December 9, 2010 / 1:28 PM / 10 years ago

CANADA FX DEBT-C$ flat to softer as greenback firms

 * C$ slightly lower at 98.86 U.S. cents
 * Canadian bond prices flat to higher
 By Jennifer Kwan
 TORONTO, Dec 9 (Reuters) - The Canadian dollar weakened
slightly against its U.S. counterpart on Thursday morning,
pressured in part by firmness in the greenback.
 The dollar edged up on Thursday, still supported by a jump
in U.S. Treasury yields earlier this week, while the euro
slipped after ratings agency Fitch downgraded Ireland's
sovereign debt. [FRX/]
 "What we did see overnight was broad-based U.S. dollar
buying with the Canadian dollar weakening slightly against the
U.S.," said Matthew Strauss, senior currency strategist at RBC
Capital Markets.
 "It's more a move into the U.S. dollar rather than the
selling of the Canadian dollar."
 At 7:55 a.m. (1255 GMT), the Canadian dollar CAD=D4 stood
at C$1.0115 to the U.S. dollar, or 98.86 U.S. cents, down a
hair from Wednesday's finish at C$1.0108 to the U.S. dollar, or
98.93 U.S. cents.
 Strauss said moves were minimal and the market was looking
to the North American session for direction. The Bank of Canada
is expected to release its Financial System Review later on
Thursday morning, while economic releases include Canada's new
housing price index and U.S. initial jobless claims data.

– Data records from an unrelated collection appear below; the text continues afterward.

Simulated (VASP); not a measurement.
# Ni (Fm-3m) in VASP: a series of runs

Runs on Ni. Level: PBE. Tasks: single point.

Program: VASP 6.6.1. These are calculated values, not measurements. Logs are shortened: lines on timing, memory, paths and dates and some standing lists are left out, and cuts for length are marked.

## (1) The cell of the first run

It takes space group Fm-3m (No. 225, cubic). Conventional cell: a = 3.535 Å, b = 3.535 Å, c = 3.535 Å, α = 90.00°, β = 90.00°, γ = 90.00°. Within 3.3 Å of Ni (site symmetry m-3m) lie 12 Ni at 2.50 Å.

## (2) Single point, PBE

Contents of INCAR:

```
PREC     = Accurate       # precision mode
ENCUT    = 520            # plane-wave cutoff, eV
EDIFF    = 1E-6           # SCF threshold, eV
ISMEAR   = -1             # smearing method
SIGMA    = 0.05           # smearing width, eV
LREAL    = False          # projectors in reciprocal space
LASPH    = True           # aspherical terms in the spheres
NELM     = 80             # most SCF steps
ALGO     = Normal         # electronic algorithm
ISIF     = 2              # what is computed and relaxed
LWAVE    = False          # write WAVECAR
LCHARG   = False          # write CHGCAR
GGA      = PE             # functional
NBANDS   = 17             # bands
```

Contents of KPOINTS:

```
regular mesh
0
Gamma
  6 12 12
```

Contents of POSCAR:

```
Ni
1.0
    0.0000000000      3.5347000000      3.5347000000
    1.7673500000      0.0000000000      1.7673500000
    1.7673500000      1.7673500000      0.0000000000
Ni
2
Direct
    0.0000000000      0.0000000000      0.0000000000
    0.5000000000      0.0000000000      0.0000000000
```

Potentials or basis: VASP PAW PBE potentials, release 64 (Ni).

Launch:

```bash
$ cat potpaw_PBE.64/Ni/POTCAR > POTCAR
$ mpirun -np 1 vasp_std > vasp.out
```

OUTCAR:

 "Commodities slightly up, equity futures slightly up, which
suggests a bit of a risk appetite move, but that has not
filtered through to the FX market," he said.
 Key technical ranges in the short term include C$1.0139 to
the U.S. dollar, a support level for the Canadian currency,
said Strauss. A key Canadian dollar resistance level is at
C$1.0078 to the greenback.
 Canadian bond prices were largely flat to higher on
Thursday, tracking U.S. Treasuries. Debt prices edged higher
there as a better-than-expected bond auction the previous
session encouraged buyers to creep back into the market, ending
a two-day sell-off. [US/]
 The two-year bond CA2YT=RR ticked 2 Canadian cents higher
to yield 1.679 percent, while the 10-year bond CA10YT=RR was
unchanged to yield 3.264 percent.
 (Reporting by Jennifer Kwan; Editing by Chizu Nomiyama)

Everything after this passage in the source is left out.